Trusted AI Cornerstones: Performance Evaluation
AI has moved from the realms of theoretical mathematics and advanced hardware to an everyday aspect of life, decisions big and small. As its development has accelerated and its use proliferated, our requirements for AI systems have gotten more sophisticated.
At DataRobot, we define the benchmark of AI maturity as AI you can trust. Unlike an intrinsic quality such as accuracy or even fairness, trust is a characteristic of the human-machine relationship. Trust must be established between an AI user and the system.
This is the first in a series of three blog posts that shares our perspective on AI you can trust. In this installment, I’ll cover four key elements of trusted AI that relate to the performance of a model: data quality, accuracy, robustness and stability, and speed.
Quality Input Means Quality Output
Trustworthy AI is built on a foundation of high-quality data. The performance of any machine learning model is tightly linked to the data it was trained on and validated against.
Depending on your use case, you might have a mix of data in your enterprise that includes open source public data and third-party data, in addition to internal, private data. It’s important to maintain a traceable record of the provenance of your data: which data sources were used, when they were accessed, and how they were verified.
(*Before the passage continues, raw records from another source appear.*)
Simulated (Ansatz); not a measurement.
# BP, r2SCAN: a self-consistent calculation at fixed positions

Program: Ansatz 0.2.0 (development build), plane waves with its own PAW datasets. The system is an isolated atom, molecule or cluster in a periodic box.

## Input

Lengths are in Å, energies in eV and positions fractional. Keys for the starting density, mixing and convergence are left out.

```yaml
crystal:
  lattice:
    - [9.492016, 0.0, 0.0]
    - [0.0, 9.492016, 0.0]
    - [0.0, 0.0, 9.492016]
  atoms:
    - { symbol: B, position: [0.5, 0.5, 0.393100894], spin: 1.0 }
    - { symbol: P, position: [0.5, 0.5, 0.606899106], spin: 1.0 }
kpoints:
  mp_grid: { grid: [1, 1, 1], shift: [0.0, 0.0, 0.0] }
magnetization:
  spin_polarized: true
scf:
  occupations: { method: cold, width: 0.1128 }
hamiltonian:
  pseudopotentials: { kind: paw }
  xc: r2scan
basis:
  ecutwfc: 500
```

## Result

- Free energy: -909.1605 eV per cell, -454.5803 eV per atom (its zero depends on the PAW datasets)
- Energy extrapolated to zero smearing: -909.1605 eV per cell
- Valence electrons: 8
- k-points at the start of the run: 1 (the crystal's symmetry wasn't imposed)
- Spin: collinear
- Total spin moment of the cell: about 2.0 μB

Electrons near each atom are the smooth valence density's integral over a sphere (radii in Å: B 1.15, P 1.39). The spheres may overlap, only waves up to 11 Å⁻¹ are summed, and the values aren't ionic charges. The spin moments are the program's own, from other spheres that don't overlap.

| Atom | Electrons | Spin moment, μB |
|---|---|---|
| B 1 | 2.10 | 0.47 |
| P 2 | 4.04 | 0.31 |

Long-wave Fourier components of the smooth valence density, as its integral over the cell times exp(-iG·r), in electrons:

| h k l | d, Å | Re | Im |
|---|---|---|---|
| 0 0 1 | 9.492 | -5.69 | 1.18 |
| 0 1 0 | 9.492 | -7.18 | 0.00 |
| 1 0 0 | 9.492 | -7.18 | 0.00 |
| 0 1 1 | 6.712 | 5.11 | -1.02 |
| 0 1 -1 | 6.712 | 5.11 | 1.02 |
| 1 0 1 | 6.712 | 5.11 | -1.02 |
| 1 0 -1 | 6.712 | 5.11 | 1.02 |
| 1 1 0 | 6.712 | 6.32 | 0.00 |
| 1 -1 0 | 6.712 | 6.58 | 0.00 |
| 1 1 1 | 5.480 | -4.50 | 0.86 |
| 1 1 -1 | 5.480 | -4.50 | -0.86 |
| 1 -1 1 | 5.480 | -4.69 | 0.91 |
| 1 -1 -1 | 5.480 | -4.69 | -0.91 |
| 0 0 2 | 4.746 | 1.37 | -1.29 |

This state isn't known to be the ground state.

When you use third-party or open source data, it’s vital to find as much information as possible about how the data was collected, including its recency.
When you have the data in hand, assess its quality. This includes the basics:
- Computing summary statistics on each feature
- Measuring associations between features
- Observing feature distributions and their correlation with the predictive target
- Identifying outliers
You also need to identify missing or disguised missing values, duplicated rows, unique identifiers that do not carry any information for the model, and target leakage (the use of information in the model training process that would not be expected to be available at prediction time).
Use Multiple Tools and Visualizations
Accuracy is a subset of model performance indicators that measure the model’s aggregated errors in different ways. Accuracy is best evaluated through multiple tools and visualizations, alongside explainability features, and bias and fairness testing.
Binary classification models are often optimized using an error metric called LogLoss. Within binary classification, it is typical to drill down into the accuracy of the class assignment of your examples with a confusion matrix and a set of metrics and visualizations derived from it. The confusion matrix allows you to access counts of true positives, false positives, true negatives, and false negatives based on a classification threshold and additionally compute values such as a model’s sensitivity, specificity, precision, and F1 score.
The DataRobot leaderboard is populated with each end-to-end modeling approach built against a given dataset. It enables direct comparisons of accuracy between diverse machine learning approaches.
Small Changes Should Result in Small Changes
A production AI model confronts all manner of unclean, chaotic data—from typos to anomalous events—that might trigger unintended behavior from the model. Identifying those weaknesses in advance and tailoring your modeling approach to minimize them is critical to robust and stable model performance.
For model stability, the relevant changes in your data are typically very small disturbances, against which you want ideally to see stable and consistent behavior from your model. In most cases, the resulting prediction should only change a small amount.
Model robustness is measured against large disturbances or values the model has never seen before. It’s worth understanding how your model’s predictions will respond to these data disturbances. Will your prediction blow up and assume a very high value? Will it plateau asymptotically or be driven to zero?
Get Useful Conclusions Quickly
Of course, you want to develop models quickly, but the focus shouldn’t just be on getting a model up and running, but on how long it takes to a prediction. At DataRobot, that’s our goal.
There are two ways to score models. The first, called a batch prediction, sends new records as a batch for the model to score all at once. The size of the batch is extremely relevant, because there are massive differences between scoring a few hundred records with numeric and categorical data and scoring gigabytes of data. Depending on the situation, the speed to score might be more or less significant in your model selection. If the process only runs monthly and takes an hour, shaving off ten minutes is unlikely worth the tradeoff in accuracy. If the process runs daily on a large dataset, using a computationally less intensive modeling approach that returns values faster might be desirable.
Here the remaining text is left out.